State v. Atkinson

33 N.C. App. 247 | N.C. Ct. App. | 1977

CLARK, Judge.

Defendant first assigns error to the denial of his motion to exclude from evidence testimony by Detective Munday as to statements made by defendant in the bedroom prior to his arrest. Defendant contends that the officers were required to arrest defendant as soon as the packages were found and to warn him again of his Miranda rights. Under Miranda v. Arizona, 384 U.S. 436, 444, 86 S.Ct. 1602, 1612, 16 L.Ed. 2d 694, 706 (1966), the critical time at which the warnings must be given is not arrest, but during “custodial interrogation” which was defined as “questioning initiated by law enforcement officers after a person has been taken into custody or otherwise deprived of his freedom of action in any significant way.” In the present case, defendant, along with others, was told to remain in the living room and not move around. With admirable *251caution, Detective Munday then informed the group of their Miranda rights, prior to any questioning. Defendant was questioned by Detective Munday some 5 to 10. minutes after receiving the Miranda warnings and waiving his rights. It would be a triumph of technicality if the prudent officer were required to repeat the warnings after so short a lapse of time, and we decline to impose such a novel strait jacket upon diligent police officers. We find no merit in this assignment of error.

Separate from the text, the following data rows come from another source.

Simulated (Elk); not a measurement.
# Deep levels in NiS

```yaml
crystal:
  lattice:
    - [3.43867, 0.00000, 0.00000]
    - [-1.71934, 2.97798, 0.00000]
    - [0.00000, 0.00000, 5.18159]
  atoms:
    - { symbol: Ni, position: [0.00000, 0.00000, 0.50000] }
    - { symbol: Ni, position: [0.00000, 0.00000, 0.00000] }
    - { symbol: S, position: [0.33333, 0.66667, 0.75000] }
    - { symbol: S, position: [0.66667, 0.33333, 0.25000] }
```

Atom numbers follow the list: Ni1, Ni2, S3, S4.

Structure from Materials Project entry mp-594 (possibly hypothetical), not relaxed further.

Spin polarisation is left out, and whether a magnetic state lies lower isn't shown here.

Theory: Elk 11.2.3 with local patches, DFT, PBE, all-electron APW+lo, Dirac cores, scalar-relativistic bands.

Defendant next assigns error to the denial of his motion for nonsuit. Defendant particularly contends that there was insufficient evidence that he possessed the glassine bags found in the hallway closet, and that without this evidence, there was insufficient evidence of an intent to sell or deliver.

It is well settled that upon motion for nonsuit the evidence must be considered in the light most favorable to the State. See cases cited in 4 Strong, N. C. Index, Criminal Law § 104 (3d ed. 1976). An accused has possession of contraband when he has both the power and the intent to control its disposition or use. State v. Summers, 15 N.C. App. 282, 189 S.E. 2d 807 (1972), cert. denied, 281 N.C. 762, 191 S.E. 2d 359 (1972). Such possession may be either actual or constructive.. Constructive possession exists when there is no actual personal dominion over the material, but there is an intent and capability to maintain control and dominion over it. State v. Crouch, 15 N.C. App. 172, 189 S.E. 2d 763 (1972), cert. denied, 281 N.C. 760, 191 S.E. 2d 357 (1972). While it may not be necessary to show that the accused had exclusive possession of the premises where the contraband is found, where possession of the premises is nonexclusive, constructive possession of the contraband by the accused may not be inferred without other incriminating circumstances. State v. Baxter, 285 N.C. 735, 208 S.E. 2d 696 (1974); State v. Spencer, 281 N.C. 121, 187 S.E. 2d 779 (1972); Annot., 56 A.L.R. 3d 948 (1974).

In the instant case, constructive possession by the defendant of the heroin could be inferred from the evidence which showed that the heroin was found in a concealed place in his bedroom, that a needle and syringe were found in a man’s coat in his closet, and that he admitted he was a heroin user. Constructive possession over the glassine bags and tape in the hallway closet near defendant’s bedroom could be inferred from the evidence of defendant’s tenancy plus evidence which showed *252that the heroin found in defendant’s bedroom was undiluted and would produce, after cutting and packaging, about twenty street dosages. Assuming arguendo that there was insufficient evidence to show constructive possession of the materials found beneath the apartment building, we conclude that evidence of the quantity of pure heroin and packing materials found in defendant’s constructive possession was sufficient to raise an inference of an intent to sell or deliver. See State v. Baxter, supra. We find no error in the denial of defendant’s motion for nonsuit on the charge of possession with intent to sell or deliver.

No error.

Chief Judge Brock and Judge Vaughn concur.